David Seymour treaty principles proposal recognises need for clarity
David Seymour at Waitangi: If the principles of the treaty are not defined and are not clear, what is the problem with Act’s proposal to have them clearly articulated after a lengthy consultative process? Photo / Getty Images
Law & society: In 1986, the State-Owned Enterprises Act included a clause: “Nothing in this Act shall permit the crown to act in a manner that is inconsistent with the principles of the Treaty of Waitangi”.
But it was not the first piece of legislation to make reference to these “principles”. The Treaty of Waitangi Act 1975 set up a tribunal to make recommendations on claims relating to the practical application of the principles of the treaty and, for that purpose, to determine its meaning and effect and whether certain matters are inconsistent with those principles.
The legislation of 1975 and 1986 and subsequent laws that use the “principles of the treaty” mantra do not refer to the “terms” or “provisions” of the treaty but to its “principles”.
At no time was it considered necessary to define these principles. These, no doubt, were to be discovered.
Or was the assumption that there were principles to begin with that would spring like Athena fully formed from the head of Zeus?
In a sense, this recognises that events – historical, social and demographic, to mention but a few – had overtaken the precise wording of the treaty, which was an artefact.
It was by way of the principles that new life would be breathed into the treaty but those principles would be guidelines only and they would be identified and articulated by the courts.
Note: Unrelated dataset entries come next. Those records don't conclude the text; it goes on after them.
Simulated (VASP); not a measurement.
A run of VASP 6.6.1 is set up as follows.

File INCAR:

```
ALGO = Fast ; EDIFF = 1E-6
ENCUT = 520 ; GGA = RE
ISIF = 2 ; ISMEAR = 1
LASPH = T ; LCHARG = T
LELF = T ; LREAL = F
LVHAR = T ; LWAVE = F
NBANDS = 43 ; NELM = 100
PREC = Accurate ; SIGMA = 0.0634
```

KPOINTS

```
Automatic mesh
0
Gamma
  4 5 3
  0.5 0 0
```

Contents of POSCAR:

As things stand, this has not taken place. The treaty has provided a foundation for a number of developments in the law, most recently with the development of tikanga as an element of the common law. The principles of the treaty are undefined, and unarticulated. The certainty and clarity that are essential elements of law are not present.
So, if the principles of the treaty are not defined and are not clear, what is the problem with Act’s proposal to have them clearly articulated after a lengthy consultative process?
In what seems to be the practice these days, an application has been made to the Waitangi Tribunal to rule on the validity of Act’s proposals, although, unlike Athena, these proposals have not yet achieved full form.